The Anglican Church In North America, in its ongoing efforts to create a prayer book, published a daily lectionary earlier this year. This is a brief review of some of the gains and losses of this lectionary.¹ Reference to yesterday’s post on general challenges in creating lectionaries with the church calendar may be helpful background. Most comparisons are to the 1979 Episcopal Daily Office Lectionary, which the ACNA lectionary is intended to replace.
The most notable improvement is the return to the 30-day cycle of Psalms. This innovation appeared in Cranmer’s first prayer book in 1549. Then, it was an easing of the 7-day Psalm cycle that was commonly used (and is still used in monastic settings.) The 1979 Daily Lectionary stretched the Psalms out to 3 months and placed them in non-sequential order. The return to a sequential, 30-day cycle is welcome.
Second, the ACNA Daily Lectionary is a one-year lectionary. The 1979 was a 2-year cycle, which obviously departs from the intention of the English reformers that “the whole Bible (or the greatest part thereof) should be read over once in the year.” The 1979 thinned things out too far, much as with the Psalms.
The ACNA also includes the Song of Solomon and more Old Testament than the 1979 as well as the entire New Testament. My general rubric for Scripture reading is “more is better” so any additions are welcome.
The biggest problem with the ACNA Daily Lectionary is systematic and has challenged all Anglican lectionaries since 1871 — it attempts to follow the seasons of the church year. The challenges this creates were discussed at length in yesterday’s post. For the first 300+ years, the Anglican church had a daily lectionary that was largely independent from the church calendar. This practice greatly simplifies the construction (and following) of a daily lectionary since everything is tied simply to the month and date.
The second weakness, as addressed in my Non-Parenthetical Lectionary, is the failure of the lectionary to cover the whole Bible in a year. Significant portions of the Old Testament are not read and this marginalizes these passages since many will not bother to discover what is omitted and read them for themselves.

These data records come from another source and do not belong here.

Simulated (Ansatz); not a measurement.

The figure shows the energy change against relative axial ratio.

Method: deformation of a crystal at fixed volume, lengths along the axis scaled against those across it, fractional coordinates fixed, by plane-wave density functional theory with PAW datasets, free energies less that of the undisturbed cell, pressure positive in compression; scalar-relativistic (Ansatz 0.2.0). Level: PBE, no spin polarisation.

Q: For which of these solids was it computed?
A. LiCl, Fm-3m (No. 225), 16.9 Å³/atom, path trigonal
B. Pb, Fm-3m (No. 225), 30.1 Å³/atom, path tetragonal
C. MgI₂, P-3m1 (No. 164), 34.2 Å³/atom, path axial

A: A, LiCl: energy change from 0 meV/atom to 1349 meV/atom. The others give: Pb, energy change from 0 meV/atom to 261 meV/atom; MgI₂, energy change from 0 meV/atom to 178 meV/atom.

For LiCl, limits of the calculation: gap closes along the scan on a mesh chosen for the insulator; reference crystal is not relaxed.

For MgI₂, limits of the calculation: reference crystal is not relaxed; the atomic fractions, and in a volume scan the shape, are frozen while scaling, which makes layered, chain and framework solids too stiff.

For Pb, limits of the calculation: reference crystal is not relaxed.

Third, this lectionary follows the pattern of the 1962 Canadian lectionary (which it is largely patterned after) of having separate readings for Sunday that break the flow of the rest of the week. This both removes those passages from their larger context in their respective books and creates a temptation for readers to ignore the Sunday readings all together since they are likely attending services that will address them anyway.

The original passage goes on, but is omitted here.